This Amendment No. 1 to the joint statement on Schedule 13D with respect to the common stock, $0.01 par value (the “Common Stock”), of Lifetime Brands, Inc., a Delaware corporation (the “Issuer”), filed by Mill Road Capital II, L.P., a Delaware limited partnership (the “Fund”), Mill Road Capital II GP LLC, a Delaware limited liability company (the “GP”), Thomas E. Lynch and Scott P. Scharfman (collectively, the “Reporting Persons”) on December 16, 2013 (such joint statement, as amended herein, the “Schedule 13D”), amends the Schedule 13D as follows:

 

1. Item 3 of the Schedule 13D shall hereby be amended and restated in full as follows:

 

     “Item 3.     Source and Amount of Funds or Other Consideration

The Reporting Persons acquired beneficial ownership of an aggregate of an aggregate of 822,291 shares of Common Stock for $10,641,230.09 using working capital from the Fund and the proceeds of margin loans under margin loan facilities maintained in the ordinary course of business by the Fund with a broker on customary terms and conditions.”

 

2. Paragraphs (a), (b) and (c) of Item 5 of the Schedule 13D shall hereby be amended and restated in full as follows:

 

     Item 5.     Interest in Securities of the Issuer

(a, b) The percentages of beneficial ownership reported in this Item 5, and on each Reporting Person’s cover page to this Schedule 13D, are based on a total of 13,598,921 shares of the Common Stock issued and outstanding as of July 31, 2014, as reported in the most recent quarterly report of the Issuer on Form 10-Q for its fiscal quarter ended June 30, 2014. All of the share numbers reported below, and on each Reporting Person’s cover page to this Schedule 13D, are as of October 3, 2014, unless otherwise indicated. The cover page to this Schedule 13D for each Reporting Person is incorporated by reference in its entirety into this Item 5(a, b).

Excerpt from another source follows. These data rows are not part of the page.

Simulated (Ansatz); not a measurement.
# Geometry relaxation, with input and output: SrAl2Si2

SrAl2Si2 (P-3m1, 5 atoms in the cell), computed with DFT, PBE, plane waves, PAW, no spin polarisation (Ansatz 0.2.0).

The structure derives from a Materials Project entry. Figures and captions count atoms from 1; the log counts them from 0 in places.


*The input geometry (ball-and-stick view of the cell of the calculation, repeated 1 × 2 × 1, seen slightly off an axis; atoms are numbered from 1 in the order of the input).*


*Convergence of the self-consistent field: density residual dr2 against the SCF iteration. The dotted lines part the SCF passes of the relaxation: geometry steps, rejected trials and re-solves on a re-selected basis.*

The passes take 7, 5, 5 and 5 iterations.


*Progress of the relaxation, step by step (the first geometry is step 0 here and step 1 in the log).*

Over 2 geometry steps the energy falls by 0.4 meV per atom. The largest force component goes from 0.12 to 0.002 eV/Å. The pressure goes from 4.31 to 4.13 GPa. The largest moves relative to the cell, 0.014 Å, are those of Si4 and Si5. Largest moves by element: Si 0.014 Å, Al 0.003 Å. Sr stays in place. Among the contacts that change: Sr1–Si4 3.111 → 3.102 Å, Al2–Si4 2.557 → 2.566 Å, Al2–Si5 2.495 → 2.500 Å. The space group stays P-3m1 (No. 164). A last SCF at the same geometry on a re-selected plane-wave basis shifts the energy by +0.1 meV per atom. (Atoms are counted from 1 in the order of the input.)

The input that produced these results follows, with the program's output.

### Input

The Fund directly holds, and thus has sole voting and dispositive power over, 822,291 shares of Common Stock. The GP, as sole general partner of the Fund, also has sole authority to vote (or direct the vote of), and to dispose (or direct the disposal) of, these shares of Common Stock on behalf of the Fund, and each of Messrs. Lynch and Scharfman has shared authority to vote (or direct the vote of), and to dispose (or direct the disposal) of, these shares on behalf of the GP. Accordingly, each of the Reporting Persons beneficially owns 822,291 shares of Common Stock, or approximately 6.0% of the outstanding shares of Common Stock, and the Reporting Persons beneficially own, in the aggregate, 822,291 shares of Common Stock, or approximately 6.0% of the outstanding shares of Common Stock. Messrs. Goldman and Jacobs do not have beneficial ownership of any shares of Common Stock.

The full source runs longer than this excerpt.